“He’s interested in the idea, and you’re interested in your idea.”
After the craziness of last week’s drug fueled fever dream of an episode, Mad Men returned to some straightforward story telling with familiar tales of casual infidelity and accidental stabbing. We start in a meeting with Don, Ted, and Peggy, as they go over an upcoming pitch, while the two bosses squabble over whose idea to use. Peggy, who is smart enough that heir no good side to choose when bosses are fighting, continually positions herself in between the collected ego of Don and Ted.
Peggy’s rough day continues when she arrives at her dump of an apartment to find an injured Abe being uncooperative to a NYC police officer. Apparently Abe was mugged on the subway, and was stabbed in the process, but is now refusing to provide details about his attacker, particularly the ethnicity. Abe has entered full on 60’s radical mode, and rants about the police state that they will soon have to rise up against. Peggy is at odds with this vision, because it conflicts with the stable life that she wants for herself and has worked so hard to create. After a rock gets thrown through a window, Peggy builds a makeshift spear, and when startled by Abe, jumps and stabs him with it. The scene of them in the ambulance was one of the funnier scenes on the show this season, as crazy as that sounds. In a priceless moment, Peggy asks the EMT if Abe is going to be ok, and gets only a shrug in return. Abe breaks up with Peggy right there, and says that she stands for everything he hates. The end of her story this weeks, finds Peggy alone, stuck between all the men in her life.
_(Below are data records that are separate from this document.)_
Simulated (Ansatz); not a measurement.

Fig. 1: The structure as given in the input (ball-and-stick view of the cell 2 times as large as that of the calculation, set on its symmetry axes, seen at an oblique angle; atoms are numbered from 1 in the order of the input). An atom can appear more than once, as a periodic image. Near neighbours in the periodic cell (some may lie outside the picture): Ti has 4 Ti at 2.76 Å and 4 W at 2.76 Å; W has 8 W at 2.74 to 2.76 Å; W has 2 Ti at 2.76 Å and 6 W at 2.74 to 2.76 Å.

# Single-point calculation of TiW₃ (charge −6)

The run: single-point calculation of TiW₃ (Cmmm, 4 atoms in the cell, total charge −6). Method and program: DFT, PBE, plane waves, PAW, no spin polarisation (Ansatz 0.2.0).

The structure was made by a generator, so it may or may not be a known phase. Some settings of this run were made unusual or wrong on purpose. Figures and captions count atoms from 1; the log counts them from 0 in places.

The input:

This season, Mad Men has put particular emphasis on the past, and so it only makes since that at some point Don and Betty would relive the insanity and anger that was their marriage. Bobby Draper has been away at camp for the summer, and Don and Betty both make the trip spend the last day with him. Betty has lost the excess weight that has plagued her for two years, and ditched her recently darkened hair. Now, in shorts, and with her blond hair in bob, she looks the same as when Don married her. Don likes to put people in boxes, and once they are in those boxes it’s next to impossible for them to escape. Betty managed to escape from her box, at the cost of her marriage to Don, but now, with her new husbands run for political office, it seems like Betty has stopped her slow progress towards having her own identity and returned to the role of the stereotypically perfect housewife. Don sees her back in the role that he always wanted to play and he has to have her. This gives Don a chance to give post-coital speech about the difference between sex and intimacy, about how having one does not always have to imply the other. The next morning, Don awakes to find Betty with her new husband Henry, seemingly happy, while he is the one he had to wake up alone.
The final subplot follows Roger on his descent straight into useless old guy territory. He takes his too-young grandson to see Planet of the Apes, failing as most do who try to emulate Draper, and terrifies the boy, and then barges in on Joan and Bob’s day date, only to be told that he is not the father that Kevin, his secret child with Joan, needs. I mention this all so I have the chance to ask WHO THE HECK IS BOB BENSON?!
Character Study: Megan Draper
Poor, sad Megan. She really hasn’t had much to do this season. Her primary actions have been struggling on her soap opera, being a terrible step-mother to the Draper kids, and watching her marriage slowly breakdown as her husband has an affair with one of her only friends. Now while all that could make for compelling character drama, when it’s dragged out over eight episodes it feels very sloooooooow, even by Mad Men standards. Her primary scene in this episode even had a moment of meta-commentary on her characters predicament on the show. Megan’s soap opera co-star arrives at the apartment, and Megan immediately begins to pour her heart out to her. This is the moment her co-star decides to lean in and kiss Megan, instantly reminding everyone that this is the woman who wanted Megan and Don to swing with her and her husband. Megan rebuffs her advances not once, not twice, but three times, in one of the funnier scenes on Mad Men this season. She then points out the obvious nature of Megan’s scene, she actually calls it that, as the sad lonely girl.
The character of Megan has definitely taken a step into the background of the show’s cast, which feels surprising considering the prominence her character enjoyed last season. Back then, she took on challenges, quit her unfulfilling job, wallowed in the depths of wannabe actors, got a shot at her big break, and even did the impossible: made Don Draper change, even if it was only temporary. This season, Megan seems to be stuck and is very unhappy about it. It harkens back to the old Betty of season one, stuck in an increasingly loveless marriage, but still trying to keep up the façade. On a show as obsessed with the past as Mad Men is, this must be entirely intentional. It shows how strong Don’s desire to put people into certain roles is, and how he wants his wife to play a certain role. He tried to change, and be different, but everything always comes back around in the end. Now it’s Megan’s turn to be stuck, and compared against Betty’s presumed freedom, in the role of the woman who love Don Draper the most, which means she interests him the least.